Oldsmobile Cutlass – 11 Million Sold
If the Lada is the everyman’s car of Eastern Europe, then Oldsmobile’s Cutlass is certainly America’s equivalent. The smallest, most entry-level car ever made by Oldsmobile was a sleepy sedan without much ado about… anything, really. It was a compact and eventually a mid-size sedan, built in the early sixties, all the way up until 1999. One subset of its design, the Olds 442, could be considered a proper and popular muscle car of the day – but otherwise, the Cutlass was just a pedestrian’s driver.
Relatively quaint 3.5L V8s were optioned alongside 3-speed auto or manual transmissions, with a station wagon, club coupe, convertible, and sedan available in the lineup. Acceleration was meager and suspension made the Cutless feel like somewhat of a land boat, but that didn’t matter. Over 11 million Cutlasses were sold across its entire production.
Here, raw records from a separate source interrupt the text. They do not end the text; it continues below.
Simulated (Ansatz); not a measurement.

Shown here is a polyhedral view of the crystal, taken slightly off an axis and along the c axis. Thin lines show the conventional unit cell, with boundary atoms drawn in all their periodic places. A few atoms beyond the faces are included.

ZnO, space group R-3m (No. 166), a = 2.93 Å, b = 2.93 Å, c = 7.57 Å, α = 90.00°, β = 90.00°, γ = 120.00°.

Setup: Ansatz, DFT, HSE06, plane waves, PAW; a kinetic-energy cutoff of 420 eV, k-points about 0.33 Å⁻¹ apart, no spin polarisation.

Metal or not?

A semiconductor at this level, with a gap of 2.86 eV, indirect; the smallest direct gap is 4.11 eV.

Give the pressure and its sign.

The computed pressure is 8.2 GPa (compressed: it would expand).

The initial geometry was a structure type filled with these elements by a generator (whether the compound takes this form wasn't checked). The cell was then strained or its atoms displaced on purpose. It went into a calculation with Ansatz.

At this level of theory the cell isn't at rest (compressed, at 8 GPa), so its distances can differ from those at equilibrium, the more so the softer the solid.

What did matter was the brilliance of the Cutlass’s simplicity. The Cutlass eventually accumulated a reputation as one of the brand’s most reliable, quality cars and, it, in turn, became Oldsmobile’s best-selling model of all time. To be fair, the Cutlass did boast some designs in the 70’s that were considered aesthetically pleasing at the time, and the coupe of the 70’s was quite fast and offered plenty of get-up-and-go. The 442’s massive 7.46L V8 and TH-400 transmission made it a strong contender in the muscle scene, and it even came with one of the first auto-manual transmissions, thanks to the Hurst Dual-Gate shifter.